The company responds on two fronts. First they argue that Collins did not make sufficiently clear her requests for union representation and that her continuation with the interview after her requests were denied constituted permission for the interview. Secondly, they question the merits of the legal rule advanced by the Board in Mobil and Quality, and argue that the proper rule was established by this Court in Texaco, Inc., Houston Producing Division v. NLRB, 5 Cir. 1969, 408 F.2d 142.
As a preliminary matter, we conclude from a careful reading of the record that Collins adequately raised the question of union representation and we know of no rule that would require her to halt the interview completely in order to be able to raise before the Board and this Court the question of her right to that representation. Consequently, we face squarely the question decided by the Board in Mobil and Quality, and reject the rule enunciated there. Our conviction in this regard is strengthened by the recent opinions of the Seventh and Fourth Circuits which denied enforcement of the comparable portions of the Board's orders in Mobil and Quality. Mobil Oil Corp. v. NLRB, 7 Cir. 1973, 482 F.2d 842; NLRB v. Quality Manufacturing Co., 4 Cir. 1973, 481 F.2d 1018.
Our inquiry into the merits must initially focus on the nature of the confrontation between Collins on the one hand and York and Hardy on the other. There has been no suggestion that the meeting was anything other than a preliminary fact-finding interview. Indeed the Board in its brief before this Court consistently refers to the meeting as an investigative interview. As we said in our Texaco decision on related facts, there is no evidence that the company sought to deal with the employee about the consequences of her misconduct: " [t]he function of the interview was to question [the employee], not to bargain with [her]." 408 F.2d at 144.

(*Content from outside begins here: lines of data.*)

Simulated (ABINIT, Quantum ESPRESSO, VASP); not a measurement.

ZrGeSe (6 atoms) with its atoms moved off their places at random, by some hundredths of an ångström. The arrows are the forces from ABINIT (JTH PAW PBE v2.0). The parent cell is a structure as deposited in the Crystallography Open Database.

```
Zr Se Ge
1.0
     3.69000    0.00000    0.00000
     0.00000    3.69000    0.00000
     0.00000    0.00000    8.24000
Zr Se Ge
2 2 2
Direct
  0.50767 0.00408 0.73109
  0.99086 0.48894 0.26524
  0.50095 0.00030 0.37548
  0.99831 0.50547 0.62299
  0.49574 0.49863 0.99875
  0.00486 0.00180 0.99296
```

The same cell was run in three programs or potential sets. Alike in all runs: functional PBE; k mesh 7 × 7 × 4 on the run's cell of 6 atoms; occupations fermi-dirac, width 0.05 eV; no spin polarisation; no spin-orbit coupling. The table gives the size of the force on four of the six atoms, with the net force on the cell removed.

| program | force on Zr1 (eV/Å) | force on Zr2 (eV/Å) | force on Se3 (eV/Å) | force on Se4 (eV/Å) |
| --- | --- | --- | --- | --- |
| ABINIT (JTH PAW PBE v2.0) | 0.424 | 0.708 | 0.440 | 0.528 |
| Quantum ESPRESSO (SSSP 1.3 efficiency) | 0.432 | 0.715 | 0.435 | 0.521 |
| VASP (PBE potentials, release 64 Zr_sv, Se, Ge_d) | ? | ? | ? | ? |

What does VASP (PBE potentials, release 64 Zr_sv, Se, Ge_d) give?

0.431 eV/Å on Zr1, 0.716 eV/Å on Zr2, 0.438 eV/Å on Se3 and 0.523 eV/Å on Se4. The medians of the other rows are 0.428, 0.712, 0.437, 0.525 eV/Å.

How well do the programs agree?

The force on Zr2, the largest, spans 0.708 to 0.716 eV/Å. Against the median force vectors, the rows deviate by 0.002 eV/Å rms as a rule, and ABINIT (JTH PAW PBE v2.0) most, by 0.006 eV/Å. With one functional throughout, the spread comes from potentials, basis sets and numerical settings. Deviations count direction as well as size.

With the interview thus defined, it is not surprising that the company seeks to rely on a long line of Board decisions, each of which indicates-either directly or indirectly-that no union representative need be present. See, e. g., Illinois Bell Telephone Co., 1971, 192 N.L.R.B. No. 138; Texaco, Inc., Los Angeles Terminal, 1969, 179 N.L.R.B. 976; Wald Manufacturing Co., 1970, 176 N.L.R.B. 839, aff'd, 6 Cir. 1970, 426 F.2d 1328; Dayton Typographic Service, Inc., 1969, 176 N.L.R.B. 357; Jacobe-Pearson Ford, Inc., 1968, 172 N.L.R.B. No. 84; Chevron Oil Co., 1967, 168 N.L.R.B. No. 574; Dobbs Houses, Inc., 1974, 145 N.L.R.B. 1565. See also NLRB v. Ross Gear & Tool Co., 7 Cir. 1947, 158 F.2d 607. The Board does not expressly repudiate those decisions, but attempts to distinguish them by finding a violation of Collins' section 7 rights by virtue of the nature of the investigative interview.
In addition to its own precedent, the Board is well aware that it must distinguish the Fifth Circuit Texaco case or that decision would be binding precedent upon us, absent en banc reconsideration. In Texaco, the Board's order, which found both an 8(a) (1) and an 8(a)) (5) violation, was denied enforcement when we found no requirement for union representation at an investigative interview. The Board contends that that case was essentially a "refusal to bargain" case which did not put at issue any other section 7 rights. This contention was considered by the Fourth Circuit in Quality and rejected by the following language, which we adopt in full.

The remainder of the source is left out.